Ignore extra channel weights when loading a checkpoint

I need to load a checkpoint with four channels into an otherwise identical model with three channels and ignore say the 4th channel.

I can’t train the model again since the compute is cost prohibitive. It seems like a fairly common issue with say RGBA <> RGB. It would also be handy for me to know how to use a single channel.

I tried walking over the state_dict:

model.load_state_dict(dict([(n, p) for n, p in checkpoint['state_dict'].items()]), strict=False)

But still get a mismatch error:

size mismatch for model.vision_model.out.2.weight: copying a param with shape torch.Size([4, 512, 3, 3]) from checkpoint, the shape in current model is torch.Size([3, 512, 3, 3]).
size mismatch for model.vision_model.out.2.bias: copying a param with shape torch.Size([4]) from checkpoint, the shape in current model is torch.Size([3]).

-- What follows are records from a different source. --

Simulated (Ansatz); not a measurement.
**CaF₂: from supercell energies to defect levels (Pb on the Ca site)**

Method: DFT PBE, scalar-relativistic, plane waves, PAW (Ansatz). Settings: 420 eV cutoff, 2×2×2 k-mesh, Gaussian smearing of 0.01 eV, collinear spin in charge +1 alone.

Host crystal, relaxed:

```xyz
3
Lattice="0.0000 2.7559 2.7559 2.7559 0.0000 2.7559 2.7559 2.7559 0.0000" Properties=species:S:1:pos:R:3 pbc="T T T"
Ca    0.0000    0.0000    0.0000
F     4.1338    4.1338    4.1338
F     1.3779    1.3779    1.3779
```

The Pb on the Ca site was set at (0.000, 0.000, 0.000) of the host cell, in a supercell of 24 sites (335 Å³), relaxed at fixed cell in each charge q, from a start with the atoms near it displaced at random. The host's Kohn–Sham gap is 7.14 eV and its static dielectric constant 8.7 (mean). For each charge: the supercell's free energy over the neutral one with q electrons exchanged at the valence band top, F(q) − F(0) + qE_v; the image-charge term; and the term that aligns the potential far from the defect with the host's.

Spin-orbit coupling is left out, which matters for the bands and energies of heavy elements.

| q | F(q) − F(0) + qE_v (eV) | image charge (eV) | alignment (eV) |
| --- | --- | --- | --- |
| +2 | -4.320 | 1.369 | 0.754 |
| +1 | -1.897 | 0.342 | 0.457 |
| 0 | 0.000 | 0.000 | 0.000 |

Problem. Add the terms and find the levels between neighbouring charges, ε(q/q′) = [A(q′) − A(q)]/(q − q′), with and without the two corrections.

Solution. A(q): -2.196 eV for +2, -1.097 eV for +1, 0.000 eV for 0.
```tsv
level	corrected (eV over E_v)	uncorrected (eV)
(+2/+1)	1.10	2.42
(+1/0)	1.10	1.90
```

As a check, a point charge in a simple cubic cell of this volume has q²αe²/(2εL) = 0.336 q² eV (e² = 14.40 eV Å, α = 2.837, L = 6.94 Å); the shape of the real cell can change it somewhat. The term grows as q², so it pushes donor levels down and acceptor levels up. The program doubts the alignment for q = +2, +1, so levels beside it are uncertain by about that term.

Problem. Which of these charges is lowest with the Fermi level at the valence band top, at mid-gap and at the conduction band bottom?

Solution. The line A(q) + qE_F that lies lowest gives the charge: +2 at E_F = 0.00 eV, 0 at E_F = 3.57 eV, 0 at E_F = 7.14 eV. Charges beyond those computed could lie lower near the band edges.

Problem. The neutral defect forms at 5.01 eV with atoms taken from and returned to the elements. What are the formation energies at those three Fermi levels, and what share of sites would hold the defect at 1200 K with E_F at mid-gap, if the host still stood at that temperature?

I obviously need to walk each channel but not sure what the best way is. I appreciate any suggestions.

I have very constrained runtime compute and when considering all possible optimizations, this would be the biggest improvement I could make because 25% of inference compute is completely wasted now but having the unneeded weights in GPU memory is my main concern.

I’m a bit confused about this statement as I would assume the only difference would be in the inputs having a different number of channels (3 vs. 4).
In this case, only the first conv layer would use a single additional channel, which might be a tiny compute and memory overhead compared to every other layer and operation in this model.
E.g. check this small example:

# default RGB
modelA = models.resnet50()
x = torch.randn(1, 3, 224, 224)
out = modelA(x) # works

# check number of parameters
nb_paramsA = sum([p.nelement() for p in modelA.parameters()])

# change to RGBA inputs
modelB = models.resnet50()
modelB.conv1 = nn.Conv2d(4, 64, 7, 2, 3, bias=False)
x = torch.randn(1, 4, 224, 224)
out = modelB(x) # works

# check number of parameters
nb_paramsB = sum([p.nelement() for p in modelB.parameters()])

# compare
print((nb_paramsB - nb_paramsA) / nb_paramsB)
# 0.00012269089937124044

In any case, you could manipulate the state_dict directly by dropping the unwanted channel before calling load_state_dict.

Wow, thank you for the fascinating example, I’m surprised! I was under the impression that each channel in the model had a set of weights.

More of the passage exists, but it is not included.